Y’all, Méri sent me a wonderful little sample of Castelo Branco embroidery, from the gift shop of Francisco Tavares de Proença Júnior Museum in Castelo Branco, Portugal. Isn’t it beautiful?
Imagine an entire bedspread worked like this! Did you know that it’s actually the London V&A Museum that has the largest collection of Castelo Branco bedspreads? They aren’t on permanent display though.
Below you can see real Castelo Branco stitching! Here I have a close up of the flower. It’s in silk, and is very glossy.

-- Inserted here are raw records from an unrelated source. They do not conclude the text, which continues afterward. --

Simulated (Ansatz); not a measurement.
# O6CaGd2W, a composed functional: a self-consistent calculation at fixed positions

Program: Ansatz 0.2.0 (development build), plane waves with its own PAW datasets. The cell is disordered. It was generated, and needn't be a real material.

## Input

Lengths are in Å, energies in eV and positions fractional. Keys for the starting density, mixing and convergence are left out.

Méri wrote a series of posts about her experiences at the museum and other Castelo Branco embroidery centers. You should check them out! I found them very interesting (she writes in both Portuguese and English, so you don’t even need to translate them).
Finally, I thought you’d also like a good look at the stems.
Perhaps you or Meri could explain what the difference is between Castel Branco and Bayeux Stitch. Superficially, they look the same, but one is worked in silk and the other in wool. Tell us more!
I am not entirely sure there is a difference.
Oh! It IS beautiful! You lucky…er, duck! (referring to your blog header ~grin~)
Very lovely!! Thank you Meri and Hannah!!
Rachel: EGA published an article ” Bayeux Stitch–Ancient and Modern” by Jan Messent. Check it out.
Meri; there are two interesting conferences/exhibits in Guimares and Covilha. If you go, give us a report. Please. The info. is posted on this web site http://atelier.laine.pagesperso-orange.fr/groupelaine.htm
Very interesting stitch..both the names are new to me..went through Mary’s site and I think i got the stitch..it is very interesting..it is more interesting the way the feather stitch is used for stems.i just loved it..thanks for sharing. I learnt something new.:)
I will be watching to see what you do with it 🙂 I always love your work.
OMG! Hannah Thanks for the mention. I’m happy you’ve liked the sampler. I’m a little away from reading blogs I apologise I haven’t answered before.
Rachel: as far I know what is the Bayeux stitch it looks like Castelo Branco stitch. But I’m not sure. It is my intention to go back to Castelo Branco and talk more and more with The Museum embroderers. I’m waiting for Spring…
Monique: thanks for the link! I hope to go to Guimaraes exhibit…
Thank you all 🙂
Hannah: after Rachel question I’ve looked again the book I brought from Castelo Branco and now I can say that Bayeux Stitch is the same as Castelo Branco stitch; long ago also known as Oriental stitch.
I think the main difference is that tapestries in Bayeux stitch are made with wool and Castelo Branco embroidery is made with silk.